On February 17, 2016, Obama announced his appointment of Tom Donilon as the chair of the newly-created Commission on Enhancing National Cybersecurity and Palmisano as his deputy. (Photo by Chip Somodevilla/Getty Images)

The greatest threat to the security of U.S. companies is no longer the hacker attacking from beyond network walls. Now, it is the insiders already within those walls, and equipped with an all-access pass. Last year, 55% of cyber-attacks were carried out by insiders, according to IBM. [1] Companies overwhelmingly continue to direct security funding to traditional network defenses that fail to prevent damage from insiders. Unfortunately, the growing impact of insider threats on private sectors companies not only poses a risk to the companies’ proprietary information and data, but also has a direct impact on the national and economic security of the United States. Government regulation and White House Executive Orders continue to positively focus on public-private partnerships and information sharing.

However, there is an overall lack of knowledge of insider threats, and the public and private sector cannot share what they do not know. If companies and the U.S. government wish to protect themselves from insider threats, they should partner on a security strategy and regulation that combines comprehensive data on user and system behavior, advanced analytic tools and automated incident-response. Luckily, there is a rapidly-growing, but untapped, market of robust solutions for a variety of architectures, including cloud-based systems. While both private companies and the U.S. government will have to balance privacy and security, the government will have the added responsibility of regulating privacy.

The enemy at hand

An insider threat may be a malicious employee who consciously or unwittingly exfiltrates data, sabotages a company’s IT systems, or manipulates its data and systems. Cases of trusted insiders who abused their privileges to remove data include Edward Snowden’s theft and disclosure of classified information in 2013, and Jun Xie’s exfiltration of 2.4 million files from GE Healthcare’s secure network in 2014. [2] “More often, however, the insider is an unwitting accomplice who falls prey to social engineering and clicks malware in a phishing email. Insiders put that value at risk,” explained retired Admiral Mike McConnell, former Director of National Intelligence and former Director of the National Security Agency (NSA).
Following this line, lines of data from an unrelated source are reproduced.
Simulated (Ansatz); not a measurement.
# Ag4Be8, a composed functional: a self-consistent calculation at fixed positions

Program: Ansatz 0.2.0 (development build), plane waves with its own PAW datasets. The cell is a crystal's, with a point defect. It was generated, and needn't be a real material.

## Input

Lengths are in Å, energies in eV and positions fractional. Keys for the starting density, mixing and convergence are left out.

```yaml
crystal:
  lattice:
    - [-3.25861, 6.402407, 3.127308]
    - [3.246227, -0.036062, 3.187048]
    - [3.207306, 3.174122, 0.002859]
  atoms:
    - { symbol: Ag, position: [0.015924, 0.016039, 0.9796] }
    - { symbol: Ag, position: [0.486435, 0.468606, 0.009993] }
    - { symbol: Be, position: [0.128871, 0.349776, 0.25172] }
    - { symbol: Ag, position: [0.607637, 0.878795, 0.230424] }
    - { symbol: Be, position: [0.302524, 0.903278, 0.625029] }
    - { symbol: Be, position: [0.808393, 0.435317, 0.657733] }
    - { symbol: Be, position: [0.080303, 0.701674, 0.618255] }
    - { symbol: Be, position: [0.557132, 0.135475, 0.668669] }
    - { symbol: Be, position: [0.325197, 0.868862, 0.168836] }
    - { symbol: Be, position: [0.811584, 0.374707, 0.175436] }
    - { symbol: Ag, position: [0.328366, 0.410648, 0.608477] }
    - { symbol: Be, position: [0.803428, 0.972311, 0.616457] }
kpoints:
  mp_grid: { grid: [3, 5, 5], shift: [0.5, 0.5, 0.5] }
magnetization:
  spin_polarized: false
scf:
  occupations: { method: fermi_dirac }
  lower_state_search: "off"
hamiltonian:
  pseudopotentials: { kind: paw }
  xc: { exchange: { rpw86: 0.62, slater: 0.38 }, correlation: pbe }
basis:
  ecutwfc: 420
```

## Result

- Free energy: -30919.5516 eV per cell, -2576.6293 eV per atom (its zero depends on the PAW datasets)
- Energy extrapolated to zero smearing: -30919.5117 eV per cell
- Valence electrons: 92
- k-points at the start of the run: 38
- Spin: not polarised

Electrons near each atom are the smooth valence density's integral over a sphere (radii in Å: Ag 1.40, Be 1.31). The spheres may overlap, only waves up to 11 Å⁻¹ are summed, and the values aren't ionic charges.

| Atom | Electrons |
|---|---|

For example, in the 2015 cyber-attack against Ukrainian power companies, malware implanted through a phishing email targeting IT staff and system administrators allowed malicious outsiders to gain insider access to the system. [3] McConnell continued, “Information of huge value measured in trillions of dollars is stored digitally. Insiders put that value at risk.”

Our current grasp

Despite this known and expanding risk from insiders, there is little attention paid to this issue. For example, the Security and Exchange Commission’s Cybersecurity Examination Initiative has not mentioned insider threat since it started issuing guidance on cybersecurity examinations in 2014. Though the Federal Financial Institutions Examination Council’s Cybersecurity Assessment Tool does mention insider risk briefly, its vague recommendations for “Processes…to monitor potential insider activity that could lead to data theft or destruction” are insufficient given the potential, grave impact of the threat.